The HC had recently ordered a stay on permissions for new projects owing to the saturation of the city’s dumping grounds. The analysis of the residential market performance between January till June this year indicates that the number of launches have dropped by 36 per cent from January to June 2016, with builders unable to adequately market their projects while complying with RERA regulations.
The study also found a rising concern among developers over the existing unsold inventory of 1,38,652 units in Mumbai, which could take more than two years to exhaust. The findings showed that developers’ efforts to reduce the number of unsold units have triggered steady sales in the Kalyan-Dombivali belt. Samantak Das, chief economist at Knight Frank, said the pending finalisation of the new Development Plan for the city has added to the slowdown in new launches. “In terms of sales, the effects of demonetisation have mostly been overcome in the first two months of this year. We can determine whether the impact is over or not only after observing the market for another quarter at least. The drop in launches, which have been hit more than sales, is because of the lack of clarity on the DP. The developers are waiting to understand the plan, which has a lot of pathbreaking suggestions,” Das said.
Referring to builders gearing up to be RERA-compliant, Das said the process was a long one. “Developers want to comply with the RERA and are in the process of re-calibrating their business model,” he said. The sector has performed somewhat better on affordable housing, with an increase in number of launches of properties where the total sale price is less than Rs 75 lakh — from 56 per cent of launches in 2016 to 84 per cent this year.
Referring to sale or leasing of units in the commercial sector, the findings say that transactions have fallen by 19 per cent. Das attributed the reason to the demand for quality space as well as the mismatch in the price expectations. “Given that there is a limited supply of space, landlords are reluctant to reduce lease rentals, which comprise 70-80 per cent of transactions. Though there is a lot of negotiation taking place, lots of transactions are in the pipeline at a mature stage and are yet to be completed,” he said.

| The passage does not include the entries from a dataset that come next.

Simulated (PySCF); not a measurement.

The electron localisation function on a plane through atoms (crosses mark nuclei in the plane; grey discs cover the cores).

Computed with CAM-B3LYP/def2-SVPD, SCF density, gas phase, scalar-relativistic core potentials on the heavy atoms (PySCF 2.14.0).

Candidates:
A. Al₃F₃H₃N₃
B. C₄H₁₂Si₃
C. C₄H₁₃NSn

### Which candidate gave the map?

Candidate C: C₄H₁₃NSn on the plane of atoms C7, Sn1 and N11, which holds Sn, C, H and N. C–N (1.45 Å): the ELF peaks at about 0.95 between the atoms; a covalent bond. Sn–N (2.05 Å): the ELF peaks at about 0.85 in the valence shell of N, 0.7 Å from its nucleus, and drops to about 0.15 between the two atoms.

Supply of newly completed office spaces was higher than last year, amounting to an area of 7.6 million square feet. Areas such as Andheri, Kurla and Ghatkopar have established themselves as the new preference for office spaces. Owing to the lack of availability in areas such as Bandra Kurla Complex and Lower Parel, rentals there have increased by 6 per cent. The recent stringent visa application norms by the US administration may be one of the reasons for the 45 per cent drop in demand for office spaces in the banking and finance, and the IT sector, the report said.
Referring to the recently rolled out GST, Shishir Baijal, chairman and managing director of Knight Frank, said, “The impact of GST on real estate would be primarily tax neutral, but loaded with gains for the affordable housing sector. The finance ministry has made it very clear that there should be no additional tax burden on consumers. It would also add another strategic push to affordable housing, which will drive the recovery of the residential sector.”